Never has our current economic system’s inability to meet our everyday needs been more evident. Workers will not be able to afford to heat their homes. Rents, mortgage payments and of course the cost of food are all rising.
This is an economic system which presides over a crumbling infrastructure. It cannot ensure sufficient water to keep food crops irrigated but – to take just one example – in July Anglian Water gave its chief executive a £337,651 bonus as part of a £1.3 million pay package and the dividend to shareholders this year was £92 million.

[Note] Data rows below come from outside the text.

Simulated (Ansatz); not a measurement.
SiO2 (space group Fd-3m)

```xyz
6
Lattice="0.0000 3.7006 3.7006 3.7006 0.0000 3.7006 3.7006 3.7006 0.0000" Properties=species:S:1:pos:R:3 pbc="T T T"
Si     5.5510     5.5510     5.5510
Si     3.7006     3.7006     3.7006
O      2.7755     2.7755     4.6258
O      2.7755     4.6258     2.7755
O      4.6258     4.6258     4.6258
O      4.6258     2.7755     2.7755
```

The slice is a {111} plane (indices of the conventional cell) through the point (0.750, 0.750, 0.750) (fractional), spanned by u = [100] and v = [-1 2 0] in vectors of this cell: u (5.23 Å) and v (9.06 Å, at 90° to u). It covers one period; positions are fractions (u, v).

A day of reckoning must come. For some it will be 1 October as the new, unaffordable, energy bills land. For others, the date is less fixed, but they know that this situation cannot endure. One group is demanding a reduction in energy bills and collecting pledges from people who intend to cancel their direct debits from 1 October if the pledges reach one million by then.
We have had a summer of being told that workers asking for a pay rise are to blame. Indeed, on the very day that Andrew Bailey, governor of the Bank of England, announced the biggest squeeze on income, he suggested that workers with “muscle” such as the rail staff should cease their fight to protect workers with less muscle. Oh yes? How does that work?
‘Workers are fighting to survive.’
Workers are fighting to survive. They know rising pay has not caused inflation: real wage levels have fallen while inflation has risen. The employing class is rushing to promote division. Here the RMT’s refusal to apologise for being slightly better paid than others should be a beacon.
The government, the Bank and the wider establishment will also be the first to say that they have some solution to the crisis rather than being its cause. In fact, the only people who can address our energy, food security and other needs are the workers in the sectors concerned. So the onus is on us to remain united and to suggest and execute the solutions.
How many times have you heard workers say they don’t trust politicians to solve anything? This healthy distrust is often portrayed as a negative, with workers lamentably “disengaged”. It isn’t. It’s a logical response to seeing politicians making a dire situation worse. Workers understand that “the system” is not working.
Capitalism cannot meet even our basic survival needs. Nor can it protect the environment here in Britain or elsewhere. Workers – not the politicians – have the answers. They are the ones who know how to maintain energy supply, water quality, heath care, food production and more.
We need to say loud and clear: capitalism isn’t working. We have known that for a long time, but we keep putting off the inevitable. Procrastination never solved anything – it’s time to act.